Liz Kendall (also known as Liz Kloepfer), who dated Bundy for several years in the early 1970s, sat down for an interview with 20/20’s Amy Robach where she discusses her life with the killer. The candid conversation airs Friday, Jan. 31 on ABC. She also appears in the new Amazon docuseries Ted Bundy: Falling for a Killer.

Liz Kendall and her daughter Molly discuss their relationship with Ted Bundy

Kendall met Bundy in 1969, shortly after she moved to Seattle from Utah. The single mom quickly fell for the charming, good-looking young man, and they ended up dating for five years before ending their relationship in 1974. By the time they broke up, Bundy had already begun murdering women, unbeknownst to Kendall. He would ultimately confess to killing 30 people, though there may have been many more victims.  

While Bundy’s killing spree began while he was dating Kendall, the face he presented to her was very different. During their time together, he even became a surrogate father to Kendall’s daughter Molly.  

“[He] put a lot of energy into making us happy, doing fun things… he always seemed to embrace us as a family unit,” she told Robach.

Kendall still has photos of her time with Bundy. But what should be happy memories have been tainted by his actions explained Molly Kendall, who is also interviewed in the 20/20 episode. 

“That’s my childhood,” she said. “Unfortunately, the memories that are attached to those pictures have lost their original emotional content and become something different.”

Kendall eventually grew suspicious of Bundy

Ted Bundy
Ted Bundy | Bettmann / Contributor

Kendall — whose relationship with Bundy was depicted in the 2019 Netflix film Extremely Wicked, Shockingly Evil, and Vile — eventually grew suspicious of her boyfriend. By 1974, a number of young women in Washington had disappeared. A composite drawing of the suspect (who one witness said called himself Ted) resembled Bundy. The man police were looking for also drove a Volkswagon Beetle, just like Kendall’s boyfriend. 

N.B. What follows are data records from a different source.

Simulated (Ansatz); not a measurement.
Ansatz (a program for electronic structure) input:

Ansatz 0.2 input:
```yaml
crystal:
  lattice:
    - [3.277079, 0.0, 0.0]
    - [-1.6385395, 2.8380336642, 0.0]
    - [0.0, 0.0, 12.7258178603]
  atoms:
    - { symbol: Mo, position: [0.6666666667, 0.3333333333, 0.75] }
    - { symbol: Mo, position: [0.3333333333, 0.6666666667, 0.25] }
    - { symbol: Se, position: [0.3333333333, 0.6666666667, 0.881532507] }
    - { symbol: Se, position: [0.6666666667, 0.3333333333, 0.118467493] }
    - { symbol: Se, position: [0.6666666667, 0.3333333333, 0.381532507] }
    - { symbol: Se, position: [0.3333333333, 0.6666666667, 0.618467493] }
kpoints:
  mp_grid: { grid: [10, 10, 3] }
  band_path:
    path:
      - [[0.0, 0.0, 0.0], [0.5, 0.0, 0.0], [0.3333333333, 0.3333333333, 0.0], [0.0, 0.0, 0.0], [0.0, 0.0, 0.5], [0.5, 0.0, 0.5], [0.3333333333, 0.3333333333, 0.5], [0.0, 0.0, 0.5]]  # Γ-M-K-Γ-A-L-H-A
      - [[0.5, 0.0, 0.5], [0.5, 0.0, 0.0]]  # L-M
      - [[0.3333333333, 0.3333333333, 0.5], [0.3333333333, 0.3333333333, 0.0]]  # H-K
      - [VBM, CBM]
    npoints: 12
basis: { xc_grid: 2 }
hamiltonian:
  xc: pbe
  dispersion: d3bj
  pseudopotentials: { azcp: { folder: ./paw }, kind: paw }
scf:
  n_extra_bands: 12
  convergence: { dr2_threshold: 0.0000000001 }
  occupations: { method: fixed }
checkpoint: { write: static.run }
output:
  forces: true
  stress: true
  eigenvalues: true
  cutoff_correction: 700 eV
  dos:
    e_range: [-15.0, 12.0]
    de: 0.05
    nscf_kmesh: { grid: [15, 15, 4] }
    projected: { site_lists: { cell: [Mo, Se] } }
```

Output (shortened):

“There were all these coincidences,” Kendall says in a trailer for the Amazon series. “I couldn’t let it go.”

Eventually, Kendall contacted police about her suspicions (as did several other people who knew Bundy). But they didn’t act on those tips. He was finally apprehended in 1975 in Utah, but later escaped and went on to murder several more women in Florida before being caught for good. Bundy was executed in 1989.

Several other women who encountered Bundy are interviewed in the Amazon series

Amazon’s five-part docuseries looks at Bundy’s killings in the context of the 1970s, when the women’s rights movement was in full swing in the U.S. In addition to Kendall, a number of other women connected to Bundy are interviewed, including reporter Barbara Grossman, detective Kathleen McChesney, and Polly Nelson, one of Bundy’s post-conviction lawyers. Karen Sparks, one of Bundy’s surviving victims, as well as friends and family of the women he killed, are also featured.

“This story has been told many times by men,” Kendall says in the trailer. “Now is the time to talk about our own story from beginning to end, because we lived, and so many people didn’t.”

The 2-hour 20/20 episode featuring Kendall airs Friday, Jan. 31 at 9/8c on ABC. The docuseries Ted Bundy: Falling for a Killer is streaming on Amazon Prime from Jan. 31.